Between the public statements, the formal rejections, and the continuing strikes, something else was happening that neither side was fully describing. Pakistan had delivered proposals and conveyed responses. Egypt’s foreign minister had been on the phone to Beijing. China’s Wang Yi had called Ankara and Cairo. Multiple intermediaries had expressed cautious optimism. And Trump had named four of his most senior officials as being engaged with Iranian counterparts, even as Tehran denied it. The silence between the strikes was not empty — it was full of diplomatic activity that was visible only in fragments.
The shape of what was happening in secret could be partially inferred from the public signals. Iran’s five-point counter-proposal was not the product of an afternoon’s reflection — it had been prepared and submitted through official channels with a level of specificity that suggested serious internal deliberation. The “no intention of negotiating for now” formulation was too carefully calibrated to be careless. Pakistan’s optimism about direct talks beginning by Friday was not the kind of statement intermediaries made without some basis in what their principals were telling them.

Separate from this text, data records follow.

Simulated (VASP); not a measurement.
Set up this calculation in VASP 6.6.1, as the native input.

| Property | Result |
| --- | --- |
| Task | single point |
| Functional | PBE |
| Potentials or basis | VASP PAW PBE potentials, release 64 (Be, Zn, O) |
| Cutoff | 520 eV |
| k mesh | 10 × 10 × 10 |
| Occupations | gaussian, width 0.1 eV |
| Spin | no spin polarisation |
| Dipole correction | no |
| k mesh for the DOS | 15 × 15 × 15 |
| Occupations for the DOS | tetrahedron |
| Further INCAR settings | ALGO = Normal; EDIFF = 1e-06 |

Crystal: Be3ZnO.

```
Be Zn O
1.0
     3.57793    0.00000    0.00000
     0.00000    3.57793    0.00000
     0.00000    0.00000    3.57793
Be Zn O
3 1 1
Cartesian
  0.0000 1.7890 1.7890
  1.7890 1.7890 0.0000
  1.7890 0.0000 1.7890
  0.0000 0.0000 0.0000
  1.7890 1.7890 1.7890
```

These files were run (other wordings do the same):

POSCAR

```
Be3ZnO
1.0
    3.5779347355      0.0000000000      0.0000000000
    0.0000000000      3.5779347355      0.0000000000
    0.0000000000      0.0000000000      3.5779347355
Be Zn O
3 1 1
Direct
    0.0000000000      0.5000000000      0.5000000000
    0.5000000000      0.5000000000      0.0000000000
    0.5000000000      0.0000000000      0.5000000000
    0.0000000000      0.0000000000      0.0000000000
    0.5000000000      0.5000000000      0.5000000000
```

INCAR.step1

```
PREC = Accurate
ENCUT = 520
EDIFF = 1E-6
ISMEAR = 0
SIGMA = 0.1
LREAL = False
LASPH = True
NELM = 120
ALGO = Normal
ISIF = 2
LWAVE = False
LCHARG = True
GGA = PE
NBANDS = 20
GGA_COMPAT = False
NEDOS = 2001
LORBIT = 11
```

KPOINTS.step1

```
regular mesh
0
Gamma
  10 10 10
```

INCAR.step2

On the American side, Trump’s specific naming of Kushner, Witkoff, Rubio, and Vance as active participants, combined with his reference to “a party in the Iranian government” that was engaging with them, suggested contact that went beyond the formal proposal-exchange process managed through Pakistani intermediaries. Whether this contact was substantive — involving genuine discussion of compromise positions — or whether it was preliminary communication about the conditions for talks, was impossible to determine from public information.
The White House’s careful language — “productive discussions,” “face-to-face talks are an option,” “don’t get ahead of yourselves” — was consistent with a situation in which real but fragile progress was being made in back channels that could not survive public exposure. This kind of diplomacy — real but deniable — was common in situations where both parties needed to maintain public postures incompatible with the positions they were willing to take in private.
What the diplomacy would ultimately produce depended on factors that were genuinely unknowable from outside: the personal relationships and trust levels between intermediaries and their principals, the internal political calculations driving each side’s flexibility or rigidity on specific issues, and whether the military and economic pressures continued to accumulate at rates that would eventually force more flexible positions than either side currently acknowledged. The silence between the strikes was where the war would be decided.